At the time of writing the Moderato testnet is at roughly 450GB of data, growing at around 10GB per day. At this rate, a 2TB disk would be full within 5 months. Once that happens, we would have to increase storage capacity or run a full node with pruning enabled. The documentation mentions that consensus data can be separated from execution data and stored on less performant (thus cheaper) storage. I am not sure what proportion of data is consensus data but if it turns out to be a sizeable portion then separating data could be an option.

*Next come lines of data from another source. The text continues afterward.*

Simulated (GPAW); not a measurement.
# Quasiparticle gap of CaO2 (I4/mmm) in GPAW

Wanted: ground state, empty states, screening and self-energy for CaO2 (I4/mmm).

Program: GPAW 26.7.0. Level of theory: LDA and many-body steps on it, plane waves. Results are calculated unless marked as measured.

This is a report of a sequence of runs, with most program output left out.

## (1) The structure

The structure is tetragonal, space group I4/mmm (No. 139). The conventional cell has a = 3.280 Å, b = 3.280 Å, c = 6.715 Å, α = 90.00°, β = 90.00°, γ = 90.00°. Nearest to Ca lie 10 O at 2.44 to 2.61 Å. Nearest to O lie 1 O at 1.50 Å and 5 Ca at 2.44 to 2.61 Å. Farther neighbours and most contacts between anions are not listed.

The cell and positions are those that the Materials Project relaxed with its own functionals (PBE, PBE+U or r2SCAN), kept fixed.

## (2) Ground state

For our disk setup, the baremetal provider we use provides two NVMe disks on the host (most providers do) so we configured those disks in RAID0 for better performance and storage. Although this would mean total data loss in case of disk failure, we make up for the risk with node redundancy and in the worst case we can reinstall and sync a node within a couple of hours using snapshots.

Networking

Low network speed won't really affect node performance that much in our experience. It does affect the snapshot download speed during the initial sync. Although the recommended minimum is 1Gbps, we have been able to run nodes with 250 Mbps (albeit with a low connected peer count).

Providers

Tempo has a few baremetal provider recommendations which are a good starting point. In my experience, OVH Advance servers seem to be the best value (starting in the $100 range). If you don't mind the EU-US ping latency, Scaleway Elastic Metal and Hetzner Dedicated Rootserver are strong contenders.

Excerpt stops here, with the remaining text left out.